Nov 25, 2025

From Over-Engineered to Obvious: Simplifying HAProxy SPOA Architecture

When I first built the HAProxy SPOA Remediation Component, I got ambitious.

I wanted something horizontally scalable, future-proof, and flexible enough to support features I had not even designed yet. I ended up with a parent and worker architecture, a custom IPC (Inter-Process Communication) mechanism, a bespoke TCP protocol, and an admin socket that could spawn new workers on demand.

On paper, it looked clever.

In reality, most users just wanted one fast and reliable HAProxy SPOA listener. They did not want to learn a mini distributed system to debug why a decision failed.

This is how I transitioned from a multi-process, IPC-heavy design to a single SPOA listener backed by goroutines and shared in-process state, and why I now prefer boring and obvious over clever and abstract.

The Original Design: Parent and Worker With Shared State

What I was trying to achieve

My original goals for the HAProxy SPOA component were:

Use multiple CPU cores efficiently
Avoid external dependencies such as Redis
Keep global decisions and configuration in one place, including:
- Blocked IPs and ranges
- Country ISO codes
- Per hostname behaviour, such as ban or captcha

From these goals, I designed a parent and worker model.

Parent process:

Central authority for the shared state
Knows about IP decisions, country codes, and per hostname configuration
Coordinates multiple workers

Worker processes:

Talk directly to HAProxy via SPOE over TCP or Unix sockets
For each SPOE request, call the parent to fetch decisions and configuration

I also imagined future use cases:

Multiple SPOA listeners per node
Dynamic worker spawning under high load
An admin socket that could:
- Spawn new workers without restarting
- Update per hostname configuration at runtime

In short, I had built a small SPOA platform instead of a straightforward remediation component.

How the IPC worked

To make this design work, I added:

A Unix socket between the parent and workers
A custom TCP protocol using gob to encode and decode Go structs

Each SPOE request followed roughly this path:

HAProxy → worker via SPOE (TCP or Unix)
Worker → parent via Unix socket with a gob encoded request
Parent → worker with a gob encoded response including IP decision, ISO code, and hostname config
Worker → HAProxy with the SPOE response

So every request involved an extra round-trip inside the server, using a custom protocol.

Where It Hurt: Complexity, Fragility, and Latency

The architecture worked on a good day, but the trade-offs were not worth it.

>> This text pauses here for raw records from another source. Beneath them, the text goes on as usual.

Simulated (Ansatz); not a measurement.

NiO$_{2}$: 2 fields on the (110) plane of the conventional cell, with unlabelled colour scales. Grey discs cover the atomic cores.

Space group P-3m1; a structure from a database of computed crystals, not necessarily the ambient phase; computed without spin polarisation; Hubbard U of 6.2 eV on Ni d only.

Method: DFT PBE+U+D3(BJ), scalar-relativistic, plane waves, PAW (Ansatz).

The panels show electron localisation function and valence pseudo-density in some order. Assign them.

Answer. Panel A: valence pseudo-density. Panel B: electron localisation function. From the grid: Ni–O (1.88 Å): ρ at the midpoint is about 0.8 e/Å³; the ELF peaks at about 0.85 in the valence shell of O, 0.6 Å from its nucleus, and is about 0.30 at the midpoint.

1. Code bloat and cognitive overload

Supporting the IPC architecture required:

An API layer for the parent
A server implementation to handle worker requests
A worker client that:
- Managed the Unix socket lifecycle
- Spoke the custom TCP protocol
- Serialized and deserialized structs using gob

Each layer had its own error handling, reconnect logic, and edge cases.

Over time, the codebase grew far beyond the size of the actual problem. New contributors and colleagues had to untangle:

Which part of the stack owned which responsibility
Whether an error came from HAProxy → SPOA or worker → parent
Where the state was stored and how it was retrieved

The architecture itself became a barrier. People spent more time learning how the system worked than adding features.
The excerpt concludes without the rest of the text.